Over the past 30 years, numerous businesses in various industries have implemented Six Sigma methodology, allowing them to deliver top-quality service and products while virtually eliminating internal inefficiencies and defects.

Although most businesses understand the concepts behind Six Sigma, implementing it requires not just a general understanding but a comprehensive strategy that outlines the necessary elements for a successful quality program. Without this plan in place, team members can be left scrambling to invent their own version of the program, which endangers its very purpose.

Here are a few fundamental tips to keep in mind when implementing a successful Six Sigma program.

team communicationCreate a Common Goal

Once an organization decides to implement a Six Sigma quality program, its very next order of business should be to get all team members on the same page. Team members should include employees close to production as well as administration and service providers. Through an executive directive, a common goal must be established for all employees in order to reduce variability, and goals and ideas of excellence should be defined and given to all team members.
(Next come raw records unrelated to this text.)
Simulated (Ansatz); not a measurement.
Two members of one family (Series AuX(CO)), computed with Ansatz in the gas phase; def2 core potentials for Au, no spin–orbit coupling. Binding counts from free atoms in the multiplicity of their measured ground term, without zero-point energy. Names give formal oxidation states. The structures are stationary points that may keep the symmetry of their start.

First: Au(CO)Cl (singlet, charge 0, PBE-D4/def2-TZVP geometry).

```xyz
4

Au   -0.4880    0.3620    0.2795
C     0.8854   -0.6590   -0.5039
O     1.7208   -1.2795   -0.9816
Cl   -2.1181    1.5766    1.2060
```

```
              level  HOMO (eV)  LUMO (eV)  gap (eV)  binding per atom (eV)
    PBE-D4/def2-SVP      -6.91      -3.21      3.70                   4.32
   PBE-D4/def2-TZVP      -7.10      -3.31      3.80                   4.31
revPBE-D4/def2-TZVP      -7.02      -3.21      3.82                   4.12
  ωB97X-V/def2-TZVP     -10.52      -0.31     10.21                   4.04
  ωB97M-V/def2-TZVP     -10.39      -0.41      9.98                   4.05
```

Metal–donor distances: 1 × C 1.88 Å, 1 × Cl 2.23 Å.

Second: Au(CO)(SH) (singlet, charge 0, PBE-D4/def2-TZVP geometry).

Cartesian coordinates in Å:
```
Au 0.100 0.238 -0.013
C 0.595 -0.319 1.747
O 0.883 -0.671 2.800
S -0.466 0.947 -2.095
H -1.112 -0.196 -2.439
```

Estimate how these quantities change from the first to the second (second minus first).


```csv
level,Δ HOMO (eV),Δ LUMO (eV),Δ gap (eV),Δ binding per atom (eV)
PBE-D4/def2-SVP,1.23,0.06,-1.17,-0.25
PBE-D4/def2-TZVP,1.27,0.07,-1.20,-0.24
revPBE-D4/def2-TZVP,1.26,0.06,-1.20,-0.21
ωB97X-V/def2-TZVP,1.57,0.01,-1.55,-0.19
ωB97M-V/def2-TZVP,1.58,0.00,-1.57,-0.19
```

Standardize the Methodology

In order for a Six Sigma project to be successful, it must define a standard approach. Otherwise, too many individuals on the team will spend countless hours redefining it again and again. Standardizing processes to achieve Six Sigma allows individuals to focus on reducing the standard deviation within their individual projects rather than obsessing over what method is to be used. Standardization creates a common approach, which means execution time of projects can be greatly reduced. It also creates a common language and cause, allowing for a true culture of teamwork.

Define Cp and Cpk

Achieving a high Cp and Cpk value means a team has been successful in reaching its Six Sigma goals, but first these goals must be established. Whatever goal is chosen, it should be directly tied to the organization’s quality goal which is established in the project charter.

For true Six Sigma success, the quality goal shouldn’t be vague like “zero defects,” which is simply not realistic. Instead, the organization should set a specific value or challenge ensuring the Cp and Cpk are stringent, but achievable.

Map the Plan

To keep the quality program focused and running on time, a plan should be mapped out, teams should be identified and processes scheduled. Organizations should be aware that process improvement programs can take anywhere from a few months to a few years to complete. During this period, it must invest its resources, time and money wisely.

During the planning stage, managers should consider hiring an outside consultant who will train and coach employees as the Six Sigma program is developed and then eventually oversee its implementation.

Set Times to Present the Ongoing Data

Throughout the program’s implementation, reviews and audits should be held to ensure progress is being made. Data should be presented and teams should describe their progress, milestones, roadblocks, needs and findings.

Create Methodologies for Optimizing Nontechnical Processes

Invisible processes, such as those found in the purchasing and finance departments, must also be defined, measured, quantified and optimized despite being non-physical or non-tangible in nature.

When properly implemented, Six Sigma reduces inefficiencies and can produce very high yields and returns. In order to be successful, organizations must plan accordingly, invest wisely and have long-term goals in place. Developing a cohesive and comprehensive strategy for implementing Six Sigma only increases the likelihood of a company achieving these business goals.